I have been trying experiment with improving performance of strcmp
under certain conditions. However, I unfortunately cannot even get an implementation of plain vanilla strcmp
to perform as well as the library implementation.
I saw a similar question, but the answers say the difference was from the compiler optimizing away the comparison on string literals. My test does not use string literals.
Here's the implementation (comparisons.cpp)
int strcmp_custom(const char* a, const char* b) {
while (*b == *a) {
if (*a == '\0') return 0;
a++;
b++;
}
return *b - *a;
}
And here's the test driver (driver.cpp):
#include "comparisons.h"
#include <array>
#include <chrono>
#include <iostream>
void init_string(char* str, int nChars) {
// 10% of strings will be equal, and 90% of strings will have one char different.
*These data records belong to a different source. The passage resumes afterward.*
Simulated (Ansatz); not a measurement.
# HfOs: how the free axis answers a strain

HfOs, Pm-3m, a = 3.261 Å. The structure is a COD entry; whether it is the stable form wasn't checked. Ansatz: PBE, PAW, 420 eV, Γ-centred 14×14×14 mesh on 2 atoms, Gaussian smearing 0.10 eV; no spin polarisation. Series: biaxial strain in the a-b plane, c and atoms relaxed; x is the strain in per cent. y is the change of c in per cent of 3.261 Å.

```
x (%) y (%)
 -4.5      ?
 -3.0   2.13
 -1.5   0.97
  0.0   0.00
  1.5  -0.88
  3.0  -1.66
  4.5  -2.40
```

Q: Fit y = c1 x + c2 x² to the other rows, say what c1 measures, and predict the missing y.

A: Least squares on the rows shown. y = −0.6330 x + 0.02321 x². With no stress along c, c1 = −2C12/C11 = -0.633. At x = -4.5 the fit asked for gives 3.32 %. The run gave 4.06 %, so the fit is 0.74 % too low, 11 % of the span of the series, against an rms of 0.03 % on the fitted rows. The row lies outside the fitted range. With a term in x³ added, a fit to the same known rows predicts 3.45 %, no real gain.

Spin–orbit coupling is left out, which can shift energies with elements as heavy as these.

// This way, many strings will share long prefixes so strcmp has to exercise a bit.
// Using random strings still shows the custom implementation as slower (just less so).
str[nChars - 1] = '\0';
for (int i = 0; i < nChars - 1; i++)
str[i] = (i % 94) + 32;
if (rand() % 10 != 0)
str[rand() % (nChars - 1)] = 'x';
}
int main(int argc, char** argv) {
srand(1234);
// Pre-generate some strings to compare.
const int kSampleSize = 100;
std::array<char[1024], kSampleSize> strings;
for (int i = 0; i < kSampleSize; i++)
init_string(strings[i], kSampleSize);
auto start = std::chrono::high_resolution_clock::now();
for (int i = 0; i < kSampleSize; i++)
for (int j = 0; j < kSampleSize; j++)
strcmp(strings[i], strings[j]);
auto end = std::chrono::high_resolution_clock::now();
std::cout << "strcmp - " << (end - start).count() << std::endl;
start = std::chrono::high_resolution_clock::now();
for (int i = 0; i < kSampleSize; i++)
for (int j = 0; j < kSampleSize; j++)
strcmp_custom(strings[i], strings[j]);
end = std::chrono::high_resolution_clock::now();
std::cout << "strcmp_custom - " << (end - start).count() << std::endl;
}
And my makefile:
CC=clang++
test: driver.o comparisons.o
$(CC) -o test driver.o comparisons.o
# Compile the test driver with optimizations off.
driver.o: driver.cpp comparisons.h
$(CC) -c -o driver.o -std=c++11 -O0 driver.cpp
# Compile the code being tested separately with optimizations on.
comparisons.o: comparisons.cpp comparisons.h
$(CC) -c -o comparisons.o -std=c++11 -O3 comparisons.cpp
clean:
rm comparisons.o driver.o test
On the advice of this answer, I compiled my comparison function in a separate compilation unit with optimizations and compiled the driver with optimizations turned off, but I still get a slowdown of about 5x.
strcmp - 154519
strcmp_custom - 506282
I also tried copying the FreeBSD implementation but got similar results.
I'm wondering if my performance measurement is overlooking something. Or is the standard library implementation doing something fancier?